The Chancellor Philip Hammond is expecting to unveil a significantly worse outlook for the public finances in November’s Budget, Treasury sources have indicated.

The Treasury’s independent forecaster, the Office for Budget Responsibility, will give an early steer on its view of the UK’s productivity growth outlook next Tuesday and officials in the finance ministry are braced for bad news.

The UK’s productivity growth outlook has a profound influence on the HM Revenue & Customs tax take, meaning a deterioration there is, automatically, bad news for the public finances.

The Chancellor is likely to use the deterioration to argue why the Government cannot give in to growing pressure to loosen spending restraint.

In the March Budget earlier this year, the OBR projected that the Government would still be running a £20.6bn deficit in 2020-21.

But Mr Hammond’s self-imposed fiscal mandate is for the deficit to be below 2 per cent of GDP in that year, implying that the Chancellor actually had about £26bn of fiscal “headroom”.

One suggestion was that this headroom could be used if the UK economy experienced a shock around the time the UK formally leaves the European Union in March 2019.

Others have argued it gives the Chancellor space to reverse contentious incoming cuts to tax credits, scrap the 1 per cent public sector pay cap and spend more on the NHS and social care.

Public borrowing so far in the 2017-18 fiscal year has been running lower than projected by the OBR, but productivity growth has also been much weaker.

If the OBR downgrades its future productivity growth forecast, as is likely, that will mean a hit to the public finances.

“We expect them to look a bit nastier,” said a Treasury source. “There’s quite a lot of expectation of room for more spending but this is the context”.

The Financial Times reported that some officials were expecting a “bloodbath” for the public finances outlook, with the £26bn of headroom reduced to “single digits of billions”.

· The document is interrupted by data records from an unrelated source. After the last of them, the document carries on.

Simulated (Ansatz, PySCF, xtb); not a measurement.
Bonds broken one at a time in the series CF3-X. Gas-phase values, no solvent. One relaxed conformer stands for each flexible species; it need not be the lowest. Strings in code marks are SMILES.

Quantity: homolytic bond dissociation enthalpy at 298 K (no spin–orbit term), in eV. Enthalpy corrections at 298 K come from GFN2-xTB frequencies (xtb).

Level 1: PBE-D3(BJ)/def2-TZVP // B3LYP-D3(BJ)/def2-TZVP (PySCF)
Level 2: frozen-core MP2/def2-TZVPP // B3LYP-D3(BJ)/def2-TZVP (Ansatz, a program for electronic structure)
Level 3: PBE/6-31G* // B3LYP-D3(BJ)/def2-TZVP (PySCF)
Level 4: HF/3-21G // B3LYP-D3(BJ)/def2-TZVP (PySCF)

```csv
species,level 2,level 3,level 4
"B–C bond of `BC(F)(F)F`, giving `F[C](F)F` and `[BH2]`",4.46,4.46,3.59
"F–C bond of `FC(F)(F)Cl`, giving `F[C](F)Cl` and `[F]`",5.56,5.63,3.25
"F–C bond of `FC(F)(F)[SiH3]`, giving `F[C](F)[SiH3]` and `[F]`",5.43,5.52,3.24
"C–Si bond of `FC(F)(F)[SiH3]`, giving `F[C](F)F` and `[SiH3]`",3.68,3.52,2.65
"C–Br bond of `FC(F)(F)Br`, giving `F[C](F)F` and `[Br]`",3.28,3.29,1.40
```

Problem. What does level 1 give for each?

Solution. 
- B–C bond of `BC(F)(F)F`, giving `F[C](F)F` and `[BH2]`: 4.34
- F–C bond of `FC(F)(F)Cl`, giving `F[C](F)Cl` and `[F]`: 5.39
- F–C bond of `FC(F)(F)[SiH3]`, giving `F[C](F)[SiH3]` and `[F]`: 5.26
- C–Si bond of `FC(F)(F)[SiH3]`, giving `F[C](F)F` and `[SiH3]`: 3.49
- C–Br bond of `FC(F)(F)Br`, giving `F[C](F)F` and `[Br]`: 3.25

However, the OBR is some way from finalising its forecasts for the November Budget so it is impossible to put a numerical estimate on the likely downgrade.

The Government’s strict line on spending has already started to fray.

It said earlier this month that it plans to increase the pay of police and prison officers by more than 1 per cent in the next pay round.

But trade unions have accused ministers of “cherry-picking” certain workers for larger rises and are demanding that all of the UK’s five million public sector workers should benefit from a 5 per cent nominal pay hike.

Is austerity over? Economics editor Ben Chu explains.

The Office for National Statistics estimates that UK output per hour productivity fell by 0.5 per cent in the first quarter of 2017, against OBR projections in March of a 0.5 per cent increase.

Over 2017 as a whole the OBR had projected that the UK economy’s potential productivity would grow by 1.6 per cent, by1.5 per cent next year and 1.7 per cent in 2019, rising to 1.8 per cent in 2020.

When the OBR unveils its latest Fiscal Evaluation Report next week it says it will outline what weak data and previous forecast errors on productivity growth “imply for the judgements about potential output that we will make in our forthcoming EFO [Economic and Fiscal outlook] which will be published alongside the Chancellor’s autumn Budget”.

It also warned in July that: “Small changes in potential output growth can build up over time to deliver large effects on the size of the economy and therefore the size of the tax base and the affordability of public spending plans.”

Many economists expect Brexit itself to reduce the UK’s long-term productivity performance by reducing trade with our nearest neighbours and also restricting immigration.

In the near-term weaker business investment, brought on by uncertainty about future trade arrangements, is already pencilled in to hurt productivity.

In November 2016, in the wake of the Brexit vote, the OBR revised down its forecast for trend potential productivity growth between 2017 and 2020, resulting in a £7.2bn hole in the public finances by 2020-21 relative to otherwise.